Winograd Fast Inner Product
$$ \gdef\delim#1#2#3{\mathopen{}\mathclose{\left#1 #2 \right#3}} \gdef\p#1{\delim({#1})} \gdef\ps#1{\delim\{{#1}\}} \gdef\floor#1{\delim\lfloor{#1}\rfloor} \gdef\ceil#1{\delim\lceil{#1}\rceil} \gdef\vec#1{\mathbf{#1}} \gdef\mat#1{\mathrm{#1}} \gdef\A{\mathcal A} \gdef\B{\mathcal B} \gdef\T{\mathsf T} $$
PN23 mentions a clever trick due to Winograd W68 to compute inner products with half the number of multiplications after pre-processing. Observe for $(a_0, a_1)⋅(b_0, b_1)$ we have
$$ a_0⋅b_0 + a_1 ⋅b_1 = (a_0 + b_1) ⋅ (a_1 + b_0) - a_0 ⋅ a_1 - b_0 ⋅ b_1 $$
where the left hand side, the conventional method, takes two multiplications. The right hand side needs three multiplications but two of them only depend on one of the inputs and can be precomputed.

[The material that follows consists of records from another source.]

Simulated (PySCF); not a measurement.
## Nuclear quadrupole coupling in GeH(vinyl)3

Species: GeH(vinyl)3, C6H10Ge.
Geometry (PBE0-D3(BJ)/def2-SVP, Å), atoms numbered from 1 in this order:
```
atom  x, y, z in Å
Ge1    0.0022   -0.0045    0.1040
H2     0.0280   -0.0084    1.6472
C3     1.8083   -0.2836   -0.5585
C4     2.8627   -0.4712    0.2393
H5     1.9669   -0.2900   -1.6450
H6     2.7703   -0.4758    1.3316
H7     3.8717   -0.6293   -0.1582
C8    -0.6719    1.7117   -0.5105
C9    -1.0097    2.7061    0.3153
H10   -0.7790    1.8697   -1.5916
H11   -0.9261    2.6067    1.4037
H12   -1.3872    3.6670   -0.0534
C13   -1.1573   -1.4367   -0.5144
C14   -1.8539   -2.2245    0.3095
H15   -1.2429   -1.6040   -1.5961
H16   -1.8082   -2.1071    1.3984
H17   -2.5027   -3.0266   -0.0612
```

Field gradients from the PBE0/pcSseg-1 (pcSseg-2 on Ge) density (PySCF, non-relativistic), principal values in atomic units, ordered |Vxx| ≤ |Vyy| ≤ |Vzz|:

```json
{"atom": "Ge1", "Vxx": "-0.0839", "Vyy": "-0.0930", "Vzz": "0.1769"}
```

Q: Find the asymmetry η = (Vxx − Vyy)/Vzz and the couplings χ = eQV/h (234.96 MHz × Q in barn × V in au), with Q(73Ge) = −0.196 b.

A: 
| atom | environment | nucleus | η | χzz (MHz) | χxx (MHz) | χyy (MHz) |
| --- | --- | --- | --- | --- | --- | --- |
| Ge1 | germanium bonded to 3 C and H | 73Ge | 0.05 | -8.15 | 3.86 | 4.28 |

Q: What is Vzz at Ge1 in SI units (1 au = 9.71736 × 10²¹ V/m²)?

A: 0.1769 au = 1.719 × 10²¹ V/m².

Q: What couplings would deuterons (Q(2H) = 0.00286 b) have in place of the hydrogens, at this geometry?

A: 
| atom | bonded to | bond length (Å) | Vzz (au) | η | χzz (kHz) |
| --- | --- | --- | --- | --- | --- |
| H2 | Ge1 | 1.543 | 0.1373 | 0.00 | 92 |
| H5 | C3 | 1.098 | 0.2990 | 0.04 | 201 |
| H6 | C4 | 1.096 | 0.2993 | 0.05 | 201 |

For arbitrary length vectors this can be repeated for all pairs
$$ \begin{aligned} \sum_{i \in [0,n)} a_i ⋅ b_i &= \sum_{i \in 2⋅[0,n/2)} \p{a_{i} ⋅ b_{i} + a_{i + 1} ⋅ b_{i + 1} } \\ &= \sum_{i \in 2⋅[0,n/2)} \p{ \p{a_{i} + b_{i + 1}} ⋅ \p{a_{i + 1} + b_{i}} - a_{i} ⋅ a_{i + 1} - b_{i} ⋅ b_{i + 1} } \\ &= A + B + \sum_{i \in 2⋅[0,n/2)} \p{a_{i} + b_{i + 1}} ⋅ \p{a_{i + 1} + b_{i}} \\ \end{aligned} $$
where we only need to store a single precomputed value per input vector
$$ \begin{aligned} A &= \!\!\!\sum_{i \in 2⋅[0,n/2)}\!\!\! -a_{i} ⋅ a_{i + 1} &\quad B &= \!\!\!\sum_{i \in 2⋅[0,n/2)}\!\!\! -b_{i} ⋅ b_{i + 1} \end{aligned} $$
Note. Generalizing this to more than two terms does not seem beneficial, as it generates $n$ useful terms, but $n^2-n$ noise terms that need to be cancelled. For $n>2$ these noise terms also include cross terms between $\vec a$ and $\vec b$ that can not be pre-computed in the same way.
Picking odd and even indices is arbitrary. Instead we can pad the vectors $\vec a$, $\vec b$ with zeros to have an even length, and then create two $\ceil{\frac{n}{2}}$ length subsequences $\mathcal A$, $\mathcal B$ and compute:
$$ \vec a ⋅ \vec b = \p{\vec a_{\mathcal A} + \vec b_{\mathcal B}}⋅\p{\vec a_{\mathcal B} + \vec b_{\mathcal A}} - \vec a_{\mathcal A} ⋅ \vec a_{\mathcal B} - \vec b_{\mathcal B} ⋅ \vec a_{\mathcal B} $$
In particular, we can can pick the lower and higher half of indices and get a block-matrix formulation
$$ \begin{aligned} \begin{bmatrix} \mat A & \mat A' \end{bmatrix}⋅ \begin{bmatrix} \mat B \\ \mat B' \end{bmatrix} &=\mat A ⋅ \mat B + \mat A' ⋅ \mat B' \\ &=\p{\mat A + \mat B'}⋅ \p{\mat A' + \mat B}-\mat A⋅\mat A'-\mat B'⋅\mat B \end{aligned} $$
The naive algorithm for matrix multiplication involves a large number of dot products. W68 shows that for large matrices the pre-processing cost ammortizes away and we can indeed half the number of multiplications. Winograd further shows that this leads to improvements for matrix inversion and solving linear systems.
Implementation
To vectorize this we can swap pairs of elements in the vector $\vec a$, so that the addition is in order:
$$ A + B + \sum_{i \in 2⋅[0,n/2)} \p{a_{i} + b_{i}} ⋅ \p{a_{i + 1} + b_{i + 1}} $$
If we split $a$ and $b$ into odd and even vectors we get:
$$ \sum_{i \in [0,n/2)} \p{a_{i} + b_{i}} ⋅ \p{a_{i}' + b_{i}'} $$
Or batched:
$$ \mat C = \vec a + \vec d + \p{\mat A + \mat B} ⋅ \p{\mat A' + \mat B'} $$